Rumors about the death of marked twine have been greatly exaggerated.
Twine, yarn, fabric, thread, cordage … the textile manufacturing industry in South Carolina – and the rest of the nation – has suffered through some tough years. At every gathering of manufacturing folks and the industry that surrounds them, someone mentions the death of the textile industry.
It’s not an easy business, say those still in textiles, but it’s still very much alive.
The textiles industry employed 24,611 workers in South Carolina in 2016, third most in the country, according to data from the National Council of Textile Organizations. With almost 50,000, Georgia has the most textile jobs, followed by more than 36,000 for North Carolina. Those numbers do not include apparel manufacturing or farms producing cotton and wool.
Nationally, there were 112,300 jobs in yarns and fabrics alone in 2017, and 550,500 workers in the supply chain.
James Richter, director of workforce development for the South Carolina Manufacturers Alliance said textiles in South Carolina continue to do well, even if it is a struggle.
“It’s a pretty vibrant industry, with well over 300 textile related operations, possibly over 500,” he said. Those that are surviving have done so by finding a market for their products and a way to produce those products with maximum efficiency. International competition supported by lower wages abroad is blamed most often. The North American Free Trade Agreement is often vilified as a key culprit.
KENTWOOL’s Keith Horn said his company has overcome Chinese competition by developing new specialty products that they pledge to deliver in high quality and always on time. And significantly, by the time the Greenville company delivers its product, the low-wage advantages of the competition have been equalized.
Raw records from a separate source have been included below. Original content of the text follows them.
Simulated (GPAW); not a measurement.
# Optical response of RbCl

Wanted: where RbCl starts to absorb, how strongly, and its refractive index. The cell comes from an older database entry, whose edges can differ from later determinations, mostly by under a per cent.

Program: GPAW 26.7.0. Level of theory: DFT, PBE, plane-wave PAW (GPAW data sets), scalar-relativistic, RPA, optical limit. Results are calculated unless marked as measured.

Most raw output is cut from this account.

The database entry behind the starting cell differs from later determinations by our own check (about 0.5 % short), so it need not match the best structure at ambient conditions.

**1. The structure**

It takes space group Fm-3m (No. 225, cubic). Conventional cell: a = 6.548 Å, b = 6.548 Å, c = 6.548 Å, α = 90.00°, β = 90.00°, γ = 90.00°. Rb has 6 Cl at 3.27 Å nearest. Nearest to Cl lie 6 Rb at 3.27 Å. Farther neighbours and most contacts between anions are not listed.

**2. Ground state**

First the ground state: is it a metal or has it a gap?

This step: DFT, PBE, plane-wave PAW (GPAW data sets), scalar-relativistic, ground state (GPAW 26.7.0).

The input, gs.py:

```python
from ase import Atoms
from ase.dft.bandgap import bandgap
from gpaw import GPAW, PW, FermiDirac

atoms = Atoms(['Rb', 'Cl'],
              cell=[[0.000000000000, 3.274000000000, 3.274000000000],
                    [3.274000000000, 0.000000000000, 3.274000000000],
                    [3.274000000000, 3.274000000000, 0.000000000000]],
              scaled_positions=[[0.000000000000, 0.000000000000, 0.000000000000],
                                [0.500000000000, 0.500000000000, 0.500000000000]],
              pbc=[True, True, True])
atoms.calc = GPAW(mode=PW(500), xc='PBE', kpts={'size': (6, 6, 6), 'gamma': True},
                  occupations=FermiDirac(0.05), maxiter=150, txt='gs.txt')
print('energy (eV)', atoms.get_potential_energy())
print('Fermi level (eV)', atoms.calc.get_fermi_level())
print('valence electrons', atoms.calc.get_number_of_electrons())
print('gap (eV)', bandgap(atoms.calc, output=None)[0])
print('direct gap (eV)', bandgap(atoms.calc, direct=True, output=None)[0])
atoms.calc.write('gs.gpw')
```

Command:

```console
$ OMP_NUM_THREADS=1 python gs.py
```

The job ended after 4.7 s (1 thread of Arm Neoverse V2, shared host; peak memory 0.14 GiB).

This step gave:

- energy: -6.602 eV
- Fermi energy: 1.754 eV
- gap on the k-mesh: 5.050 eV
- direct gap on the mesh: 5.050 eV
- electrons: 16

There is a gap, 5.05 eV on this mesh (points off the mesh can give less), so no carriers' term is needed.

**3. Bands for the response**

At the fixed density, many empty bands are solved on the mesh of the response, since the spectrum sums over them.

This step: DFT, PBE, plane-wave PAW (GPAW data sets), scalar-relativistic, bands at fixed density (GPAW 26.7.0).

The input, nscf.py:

“For a long time people thought textiles had pretty much died,” said Horn, the company’s president of manufacturing. “Those of us still in it had two choices. Continue with your game plan or adapt to your new environment. And, when you think about it, when you put pen to paper, you have to ask if it’s really cheaper to do business out of China.”
KENTWOOL has developed not just the yarns used in the end product, but also the end product. The 175-year-old family-owned company’s website includes a highly-developed retail space that helps move the products spun by the 70 employees at their Pickens County yard division.
Other manufacturers have found customers in the new industries that now dominate the state’s manufacturing scene, such as Sage Automotive Interiors, which makes products that mill workers from bygone days never heard of, like microfiber suede. The company is located close to customers and says it works to keep technology fresh.
According to the National Council of Textile Organizations, plants across the country have been aggressive about upgrading technology and facilities to help them keep up with competition.
The organization marks the recession year of 2008 as the last year of its industry slide. A string of mill closings drew a lot of public attention and created a lasting image of an industry in permanent decline. Since then, investment in mills and textile product mills has climbed. Spending on upgrades grew from $960 million in 2009 to $1.8 billion in 2014. In a speech to members published on their website, the organization’s president said mill closings after 2009 “likely are the result of normal business cycles, new investment or productivity increases instead of being tied to the massive loss of market share as was the case in the 1995-2008 timeframe.”
Being innovative and aggressive doesn’t always work, though.
One of the most recent mill closings is Alice Manufacturing Company Inc.’s Ellison plant in Pickens County. The company announced at the end of April that it would close the doors on its manufacturing operation on June 30.
The textile manufacturing company produces fabric and yarn.
“The Ellison plant team has had a proud 50-year history of producing the finest textile products in the world,” E. Smyth McKissick III, chairman of Alice Manufacturing, said in a press release announcing the closure. “Thousands of folks have come here for decades to create the highest-quality fabrics. They’ve worked together for a common purpose and have created a community of the very best people.”
The company, which has been run by the same family for its 95-year history, touts innovation on its website.
The Ellison plant was built in 1966 and was upgraded with the “latest generation” of air jet weaving products available in 2013, according to the company website. The website also mentions management strategies like Lean and Six Sigma to maximize efficiency, and it includes a spot showcasing the company’s role as a corporate citizen that supports a list of community projects and causes.
Although McKissick declined to comment further for this story, the company indicated in its news release that it had survived under NAFTA but its manufacturing arm succumbed in the end to other international trading pressures.
“The global textile industry has undergone tremendous change in recent years. Once vibrant U.S. and NAFTA markets on which plants like Ellison have depended have changed dramatically due to a flood of imports from producers in non-market economies,” the news release said.
In response to these changes, Alice Manufacturing founded a fashion bedding business in 2000 in order to become closer and more important to the final consumer, the news release said. A company representative said the bedding business is located in New York, but service and distribution are handled out of Easley.
“We are energized about the future of our fashion bedding business,” McKissick said in the news release. “This business made two acquisitions in 2017, and we believe both of these will generate terrific synergies and build on its successful platform.”
Alice Manufactuing is still looking to a future in textiles, but there is no place in it for the Easley plant or its 175 employees.